Equalising the gunwales to make them symmetrical requires not only special carpentry skills, but also the right material. One must choose long pieces of wood that have as straight a grain as possible—any natural twisting, common to most pieces of wood, will affect the way that the gunwales bend when drawn apart. The ideal material for a gunwale is a single piece, long and straight enough, with as few knots as possible; ideally, both gunwales should be made by splitting a single piece into two pieces that are equally strong because they share the same internal structure (Arima 1975: 110-111; Petersen 1986: 22).
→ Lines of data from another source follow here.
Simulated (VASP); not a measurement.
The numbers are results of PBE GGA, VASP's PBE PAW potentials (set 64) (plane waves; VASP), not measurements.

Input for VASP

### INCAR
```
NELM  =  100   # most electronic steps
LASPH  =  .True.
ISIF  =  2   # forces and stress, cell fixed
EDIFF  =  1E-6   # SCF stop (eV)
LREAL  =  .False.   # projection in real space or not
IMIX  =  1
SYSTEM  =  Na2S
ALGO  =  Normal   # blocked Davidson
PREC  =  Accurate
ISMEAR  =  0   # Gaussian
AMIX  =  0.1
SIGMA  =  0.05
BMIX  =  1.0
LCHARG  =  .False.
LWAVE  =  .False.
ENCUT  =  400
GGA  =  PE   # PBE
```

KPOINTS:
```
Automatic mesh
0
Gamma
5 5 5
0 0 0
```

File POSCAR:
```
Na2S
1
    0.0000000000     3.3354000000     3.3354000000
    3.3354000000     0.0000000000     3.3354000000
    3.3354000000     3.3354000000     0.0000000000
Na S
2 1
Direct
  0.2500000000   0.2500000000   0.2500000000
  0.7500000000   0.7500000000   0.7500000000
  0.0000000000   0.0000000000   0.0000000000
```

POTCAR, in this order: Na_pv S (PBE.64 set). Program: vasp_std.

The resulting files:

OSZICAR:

In many parts of the Arctic, it is extremely rare to find driftwood of the quality and length to make gunwales out of a single piece (Alix 2009; Grønnow 1996). Many kayaks collected from around the Arctic have gunwales that are assembled from multiple pieces, which are scarfed together by a variety of different joints. Figure 5 shows several examples of scarfed gunwales, including three from different archaeological contexts in Greenland. In all cases, each gunwale segment has very straight grain, even though the pieces are not long enough to span the entire length of the kayak. Scarf joints were probably the primary way of building gunwales before wood became available commercially. Wherever ideal pieces of driftwood were unavailable, or wherever scarfing was preferred to achieve a specific form, builders evaluated different pieces in terms of their compatibility with each other and how they could be assembled and bound together.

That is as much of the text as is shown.